About the job Site Reliability Engineer
Team Segment : Solutions Business
KKCompany Technologies, Asias leading AI multimedia technology group is dedicated to creating values for customers with core businesses of multimedia technologies, digital cloud, and AI applications.
At KKCompany, we believe in Innovation Made Simple, and technology is the answer to the struggles faced by every industry. Since its establishment two decades ago, KKCompany has expanded its portfolio, including KKBOX, BlendVision and Going Cloud. KKBOX is the worlds first platform bringing legal music streaming service to the public. It utilizes state-of-the-art streaming technology to enable excellent user experience. Our flagship brands and a base of international clients enable us to accumulate extensive data and advance analytical capabilities. The strengths along with our abundant experience in brand management help businesses achieve digital transformation successfully. We serve over tens of millions of consumers and enterprise clients in Asia cross a broad spectrum of industries such as telecommunication, multimedia, online education, fitness, smart retail and more.
KKCompany now has nearly 500 employees across offices in Tokyo, Singapore, Taipei, Kaohsiung, and Hong Kong.
*Job Overview:
We are seeking a Site Reliability Engineer (SRE) to join our team supporting services with millions of active users. This role ensures service availability, performance, and scalability through automation, monitoring, incident response, and collaboration with DevOps and application development teams.
As an SRE, you will be embedded in the lifecycle of our systems from architecture design, deployment pipelines, and observability frameworks to incident resolution. This is a highly impactful position that requires both technical depth and operational ownership.
Responsibilities:
- Monitoring & Incident Management
- Participate in on-call rotations to respond to critical incidents and ensure high service availability.
- Build and maintain monitoring and alerting tools using AWS CloudWatch or third-party platforms.
- Set up effective alerting rules, triage anomalies, and lead service recovery efforts during incidents.
- Architecture Understanding & Collaboration
- Work with Web, Backend and DevOps teams to gain deep understanding of the service architecture.
- Support integration of operational and reliability best practices into the software development process.
- Deployment & Release Validation
- Monitor new deployments and evaluate their impact on service SLAs.
- Make quick rollback decisions when deployments threaten reliability or availability.
- Infrastructure & Automation
- Automate infrastructure provisioning using Infrastructure-as-Code tools such as Terraform, AWS CDK, or CloudFormation for the core encoding service.
- Ensure highly available and scalable system design using AWS and Kubernetes.

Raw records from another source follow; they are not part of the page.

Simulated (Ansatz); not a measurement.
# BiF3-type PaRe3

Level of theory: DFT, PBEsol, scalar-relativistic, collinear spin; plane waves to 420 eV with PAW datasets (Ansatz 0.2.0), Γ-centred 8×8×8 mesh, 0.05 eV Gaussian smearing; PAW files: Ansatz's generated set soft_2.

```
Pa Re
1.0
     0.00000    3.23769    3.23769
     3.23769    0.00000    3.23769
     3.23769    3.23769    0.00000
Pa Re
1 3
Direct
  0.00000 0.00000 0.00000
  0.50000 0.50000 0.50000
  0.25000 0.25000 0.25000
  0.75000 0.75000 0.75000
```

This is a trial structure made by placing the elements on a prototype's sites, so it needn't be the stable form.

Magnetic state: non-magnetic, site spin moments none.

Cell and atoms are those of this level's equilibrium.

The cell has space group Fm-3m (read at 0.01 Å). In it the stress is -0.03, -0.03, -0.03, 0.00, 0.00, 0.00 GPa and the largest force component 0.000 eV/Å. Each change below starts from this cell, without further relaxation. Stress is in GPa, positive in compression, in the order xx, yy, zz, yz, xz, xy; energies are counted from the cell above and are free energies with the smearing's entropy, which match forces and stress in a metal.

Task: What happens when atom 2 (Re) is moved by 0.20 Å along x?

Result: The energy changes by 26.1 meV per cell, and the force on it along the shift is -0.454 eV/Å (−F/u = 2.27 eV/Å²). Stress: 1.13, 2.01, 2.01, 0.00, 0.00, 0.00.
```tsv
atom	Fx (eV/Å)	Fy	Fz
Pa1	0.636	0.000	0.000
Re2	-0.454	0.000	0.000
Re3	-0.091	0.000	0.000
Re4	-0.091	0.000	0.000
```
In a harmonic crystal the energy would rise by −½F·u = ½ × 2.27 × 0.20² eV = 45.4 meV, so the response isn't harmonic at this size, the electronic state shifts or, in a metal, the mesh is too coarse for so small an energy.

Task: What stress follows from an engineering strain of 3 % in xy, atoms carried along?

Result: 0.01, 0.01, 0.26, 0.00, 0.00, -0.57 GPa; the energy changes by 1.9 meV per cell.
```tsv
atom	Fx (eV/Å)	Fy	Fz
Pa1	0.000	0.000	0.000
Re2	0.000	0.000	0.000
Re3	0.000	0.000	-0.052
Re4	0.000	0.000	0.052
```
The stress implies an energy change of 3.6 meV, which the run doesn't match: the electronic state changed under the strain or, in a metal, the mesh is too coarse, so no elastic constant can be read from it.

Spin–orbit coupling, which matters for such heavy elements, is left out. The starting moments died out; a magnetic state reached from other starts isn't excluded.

- Toil Reduction & Operational Efficiency
- Identify repetitive manual tasks (toil) in operations and incident management.
- Design and implement automation or process improvements to reduce manual effort and increase engineering velocity.
- Documentation
- Create and maintain detailed documentation including architecture diagrams, runbooks, and postmortems.
Requirements:
- Bachelor's degree in Computer Science or a related technical field involving software or systems engineering, or equivalent practical experience.
- Willingness to take part in on-call rotations and respond quickly to incidents.
- Strong collaboration and communication skills across cross-functional teams.
- Ability to write scripting languages such as Python or Shell.
- Familiarity with AWS high availability architecture and services.
- Experience with Git and CI/CD pipelines, preferably using GitLab CI/CD.
- Experience with operating and debugging Kubernetes in production.
Nice to Have:
- Experience in optimizing service performance and reliability in cloud-native environments.
- Experience managing observability tools such as CloudWatch
- Familiarity with managing large-scale systems supporting millions of active users.
- Knowledge of auditing and compliance processes related to ISO27001.